Handicapping the Jon and Kate Announcement ThingS

What is today, America? Lo, it's the day when Jon and Kate Gosselin make their big announcement on the reality show they have, with their kids, on the TV. This could save gossip magazines! We rank the possibilities, below.

America is inexplicably fascinated with these child-rearing maniacs—a brood of kids, an unhappy marriage, what could be better to watch? I can think of literally thousands of things, but that's not the point. The point is that these people's "dramatic" lives make Americans buy gossip magazines, meaning that an entire bloodsucking industry (ours, more or less) now depends on these two purely random walking warnings against fertility drugs. The possible outcomes of tonight's show, ranked from least appealing for gossip mags to most appealing:

1. Divorce—it would be a big story for a week, at most, then die out. These people would gradually be forgotten and maybe their kids could grow up in peace. That doesn't move magazines.

2. They made up! They're staying together!—This would be good for a few weeks of crap—the original stories, then the follow ups on "How they did it," etc., and updates on how it's going for as many weeks or months as the public's interest would bear. Which wouldn't be all that many because, let's face it, happiness doesn't sell. (This was the winning guess in our poll last week, btw).

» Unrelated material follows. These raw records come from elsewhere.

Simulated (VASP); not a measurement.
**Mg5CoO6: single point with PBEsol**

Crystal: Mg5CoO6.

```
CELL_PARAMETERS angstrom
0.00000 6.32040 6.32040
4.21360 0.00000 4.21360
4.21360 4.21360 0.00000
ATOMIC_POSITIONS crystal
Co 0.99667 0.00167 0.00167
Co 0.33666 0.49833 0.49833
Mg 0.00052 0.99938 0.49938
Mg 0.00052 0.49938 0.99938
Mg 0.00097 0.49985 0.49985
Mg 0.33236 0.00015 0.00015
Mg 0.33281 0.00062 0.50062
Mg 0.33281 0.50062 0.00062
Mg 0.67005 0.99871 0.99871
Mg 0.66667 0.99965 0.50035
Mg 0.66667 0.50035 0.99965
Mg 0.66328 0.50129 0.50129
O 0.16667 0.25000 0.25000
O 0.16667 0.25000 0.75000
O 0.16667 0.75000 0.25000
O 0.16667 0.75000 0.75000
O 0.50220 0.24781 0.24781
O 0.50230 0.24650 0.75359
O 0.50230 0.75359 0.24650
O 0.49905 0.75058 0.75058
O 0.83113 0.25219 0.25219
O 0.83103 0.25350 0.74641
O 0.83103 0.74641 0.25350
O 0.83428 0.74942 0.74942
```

3. Separation, followed by endless rounds of reconciliation, spats, and counseling—This is the gold mine. It's an entire season's worth of marital drama all by itself. It drags everything out. It offers no easy resolution, just more arguments and paid. Which are television gold! This is what Bonnie Fuller thinks will happen, and she is an expert on momentary celebrity and its discontents.

So you all watch tonight and see what happens and talk to Richard, not me, about it, please lord.